Random Forest Flashcards
(45 cards)
What is a random forest?
An ensemble of decision trees that votes to make predictions.
Why use multiple decision trees in a random forest?
To reduce overfitting and improve generalisation.
What type of model is a random forest?
An ensemble learning method.
How does a random forest make a prediction?
By taking a majority vote across all decision trees.
What problem does a random forest solve that a single decision tree can’t?
Overfitting and poor generalisation.
What is bootstrapping in random forests?
Sampling training data with replacement to create varied datasets for each tree.
Why is sampling done with replacement in bootstrapping?
To allow some examples to appear multiple times and some to be left out, increasing model diversity.
What is the size of each bootstrapped sample?
The same as the original dataset size, but with duplicates and omissions.
What percentage of data is typically included in each bootstrapped set?
Around 63% of the original training data.
What are out-of-bag (OOB) samples?
The ~37% of data not included in a tree’s bootstrapped training set.
What is the purpose of out-of-bag samples?
To estimate model error without needing a separate validation set.
How is OOB error calculated?
By testing each OOB sample on trees that did not train on it, then averaging the results.
What does a low OOB error indicate?
That the model is generalising well to unseen data.
What evaluation method can be used if OOB is not suitable?
A traditional train/validation/test split or cross-validation.
How does each tree in a random forest avoid using the same features at each split?
By randomly selecting a subset of features at each split (feature bagging).
What is feature bagging?
Randomly selecting a subset of features at each decision node to promote tree diversity.
Why is feature bagging important in random forests?
It reduces correlation between trees, increasing the strength of the ensemble.
What is the final prediction in a random forest classification task?
The class with the majority vote from all trees.
What kind of learning algorithm is each tree in a random forest?
A weak learner (specifically, a high-variance model).
What kind of data can random forests handle?
Both categorical and continuous features.

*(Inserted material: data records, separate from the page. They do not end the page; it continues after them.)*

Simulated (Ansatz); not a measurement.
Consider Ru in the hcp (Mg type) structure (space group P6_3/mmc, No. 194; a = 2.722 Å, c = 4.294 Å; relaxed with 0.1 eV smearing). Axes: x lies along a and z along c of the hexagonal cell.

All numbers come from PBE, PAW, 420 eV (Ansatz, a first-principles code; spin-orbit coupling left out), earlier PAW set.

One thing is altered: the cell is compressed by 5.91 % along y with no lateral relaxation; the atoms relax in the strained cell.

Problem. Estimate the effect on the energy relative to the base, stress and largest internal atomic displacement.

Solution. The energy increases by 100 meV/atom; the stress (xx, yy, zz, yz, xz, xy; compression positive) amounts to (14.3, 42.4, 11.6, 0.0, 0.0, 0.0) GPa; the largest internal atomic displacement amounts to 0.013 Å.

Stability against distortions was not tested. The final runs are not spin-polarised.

Do random forests require feature scaling?
No, they are unaffected by feature magnitude.
Are random forests robust to outliers?
Yes, because decision trees are not sensitive to extreme values.
What is a key advantage of random forests over single trees?
They reduce variance and overfitting through averaging.
What happens if too few trees are used in a random forest?
The model may underperform due to insufficient averaging.